[Intel-xe] [PATCH] drm/xe: Fix and clarify PAT Index selection.
Matt Roper
matthew.d.roper at intel.com
Fri Jul 28 21:26:42 UTC 2023
On Thu, Jul 27, 2023 at 05:37:45PM -0400, Rodrigo Vivi wrote:
> PAT selection here in the Xe driver had inherited a lot
> of history from i915 and ended up with some strange cases
> like doing logical 'or' with 0, or even unnecessarily selecting
> pat_index = 7, instead of simply opting for the 0.
>
> XXX: More work needs to be done in MTL and PVC for the right
> selection, starting from the fact that pat_index = 2 is now the
> uncached and pat_index = 3 is WB with some kind of coherence.
>
> Signed-off-by: Rodrigo Vivi <rodrigo.vivi at intel.com>
> ---
> drivers/gpu/drm/xe/xe_bo.h | 24 ++++++++++++++++++++----
> drivers/gpu/drm/xe/xe_migrate.c | 4 ++--
> drivers/gpu/drm/xe/xe_pt.c | 10 +++++-----
> 3 files changed, 27 insertions(+), 11 deletions(-)
>
> diff --git a/drivers/gpu/drm/xe/xe_bo.h b/drivers/gpu/drm/xe/xe_bo.h
> index b29750a47d23..8c80c0784010 100644
> --- a/drivers/gpu/drm/xe/xe_bo.h
> +++ b/drivers/gpu/drm/xe/xe_bo.h
> @@ -37,10 +37,26 @@
> #define XE_BO_INTERNAL_TEST BIT(30)
> #define XE_BO_INTERNAL_64K BIT(31)
>
> -#define PPAT_UNCACHED GENMASK_ULL(4, 3)
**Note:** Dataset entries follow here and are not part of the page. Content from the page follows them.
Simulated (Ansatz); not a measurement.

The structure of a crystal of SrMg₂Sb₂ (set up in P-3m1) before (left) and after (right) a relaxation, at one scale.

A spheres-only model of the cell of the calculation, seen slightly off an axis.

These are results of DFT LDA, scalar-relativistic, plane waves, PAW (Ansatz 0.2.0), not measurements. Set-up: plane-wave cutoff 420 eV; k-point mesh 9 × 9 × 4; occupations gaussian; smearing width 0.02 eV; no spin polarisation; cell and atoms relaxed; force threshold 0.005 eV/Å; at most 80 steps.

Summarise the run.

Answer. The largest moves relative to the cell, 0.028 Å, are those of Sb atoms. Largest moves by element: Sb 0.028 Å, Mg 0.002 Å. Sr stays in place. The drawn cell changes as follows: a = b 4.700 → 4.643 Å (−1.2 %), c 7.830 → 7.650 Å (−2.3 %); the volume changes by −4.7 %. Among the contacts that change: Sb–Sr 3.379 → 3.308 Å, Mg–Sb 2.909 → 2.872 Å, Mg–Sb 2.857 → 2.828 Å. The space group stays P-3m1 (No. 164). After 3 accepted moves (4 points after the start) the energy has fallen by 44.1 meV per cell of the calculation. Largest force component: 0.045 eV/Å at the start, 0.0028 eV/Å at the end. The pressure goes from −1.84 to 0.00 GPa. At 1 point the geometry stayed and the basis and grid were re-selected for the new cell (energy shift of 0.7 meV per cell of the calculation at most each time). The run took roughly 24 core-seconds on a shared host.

> -#define PPAT_CACHED_PDE 0
> -#define PPAT_CACHED BIT_ULL(7)
> -#define PPAT_DISPLAY_ELLC BIT_ULL(4)
> +/*
> + * PAT Index Mechanism
> + *
> + * Some bits encoded in the page table entries and directories,
> + * are put together to form the "PAT_INDEX". The value of
> + * PAT Index points to some cache options such as:
> + *
> + * PAT_INDEX = 0 --> WB Cache
> + * PAT_INDEX = 1 --> WC Cache
> + * PAT_INDEX = 2 --> WT Cache
> + * PAT_INDEX = 3 --> Uncached
> + * (The full per-platform table can be found at xe_pat.c)
> + *
> + * The bits that form the PAT index for PPGTT are:
> + * PTE - [62][ 7][4][3]
> + * PDE/PDP - [62][12][4][3]
> + */
> +#define PPAT_INDEX (BIT_ULL(62) | BIT_ULL(7) | BIT_ULL(4) | BIT_ULL(3))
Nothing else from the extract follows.